How to improve a poisson based estimator using variance reduction techniques

318 Views Asked by At

Given a random number $X \sim Pois(\mu)$ for some random, i.i.d $\mu$, I'm trying to estimate $P(X \ge x)$ by simulation. The approach is to use a raw/classic estimator, where I generate a bunch of $X$, by first generating an equally large number of $\mu$ and the counting the amount of $X \ge c$ finding the mean of $$I(x) = \left \{ \begin{array} . x < c, & 0\\ x \ge c, & 1 \end{array} \right . $$

$\mu$ is a random number with a density function on the form of $f(x) = \frac{c_1}{c_2 + g(x)}$ for $x \in (0, 1)$, where $g(x)$ is a monotone, decreasing, non-linear function.

I'm trying to find out how to improve the estimator using a few different techniques, namely importance sampling, conditioning, control variate and antithetic variables, but I'm having little luck in fully grasping how to do this.

Since $P(X \ge c)$ is highly unlikely to occur, I have had to generate a huge amount of random values to get an estimate, and have estimating the value using more than $10^{9}$ samples, where the results always gave (roughly) the same estimate, in the order of $10^{-6}$, with an identical variance.

I haven't gotten around to do importance sampling yet, so just ignore that for the moment (I'm not asking for the solution, just pointers to figure out what I'm doing wrong).

Conditioning

Since it's possible to calcuate $P(X \ge c)$ for a known $\mu$, I've tried doing that directly for a set of $\mu$; this yields the same estimate as the raw estimator and greatly improveces the variance to an order of $10^{-12}$, from the raw $10^{-6}$. This feels a bit like cheating though and I'm not entirely convinced that this is actually using conditioning.

Failing to use control variates

Like with antithetic variables, I haven't managed to successfully implement control variates. I've tried using two approaches:

  • Generating $U_1 \sim U(0,1)$ to calcuate the means $\mu$ based on $U_1$ and then generate a sample of $X$ based on the means. I then generate $U_2$ and use that to generate $Y$ distributed on $N(0,1)$ with a standard deviation based on $U_2$.
  • As above, but instead of using $U_2$ to generate $Y$, use $U_1$
  • As both of the above, but swapping $N$ with some other distribution.

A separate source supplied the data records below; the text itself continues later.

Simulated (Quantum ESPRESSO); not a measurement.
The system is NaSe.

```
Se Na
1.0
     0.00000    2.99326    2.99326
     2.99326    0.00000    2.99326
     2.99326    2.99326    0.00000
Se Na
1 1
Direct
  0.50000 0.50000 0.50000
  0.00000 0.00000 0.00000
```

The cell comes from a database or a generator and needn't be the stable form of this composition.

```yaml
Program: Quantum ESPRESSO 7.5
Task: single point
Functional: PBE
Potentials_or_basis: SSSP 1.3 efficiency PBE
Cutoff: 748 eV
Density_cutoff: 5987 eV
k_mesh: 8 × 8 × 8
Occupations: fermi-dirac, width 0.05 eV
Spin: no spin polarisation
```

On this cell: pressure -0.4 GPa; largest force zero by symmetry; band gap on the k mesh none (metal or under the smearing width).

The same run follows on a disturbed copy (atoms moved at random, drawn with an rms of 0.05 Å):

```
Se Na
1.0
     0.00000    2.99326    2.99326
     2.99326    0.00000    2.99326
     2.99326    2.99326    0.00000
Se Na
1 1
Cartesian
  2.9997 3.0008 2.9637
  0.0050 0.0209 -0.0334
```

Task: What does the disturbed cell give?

The estimate is then based on $X + c (Y - E[Y])$ with $c = - \frac{cov(X,Y)}{var(Y)}$. Using these methods, I either get an estimate that's identical to the raw estimator but no improvement in variance, or I get something that's in the order of $10^{-4}$ or $10^{-12}$.

I need to use this on both the conditioned estimator and the raw estimator.

Failing to use antithetic variables

My approach for using antithetic variable is to generate $U \sim U(0,1)$ and then calculate $Y_1$, using $U$ and $Y_2$ using $1 - U$ -- i.e. $Y_1$ and $Y_2$ are clearly negatively correlated and both distributed on $U(0,1)$. I've then tried to approaches to get an estimate:

  • Generate $X_1$ using $Y_1$ and $X_2$ using $Y_2$ and finding the mean of the estimators based on $X_1$ and $X_2$
  • Generate $X_1$ using $\frac{Y_1 + Y_2}{2}$ and use $X_1$ to find the estimate.

Using both methods I always get an estimator which is only $\frac{3}{5}$ of what the raw estimator gives me. Clearly not correct.

This only needs to be done for the conditioned estimator and not for the raw estimator.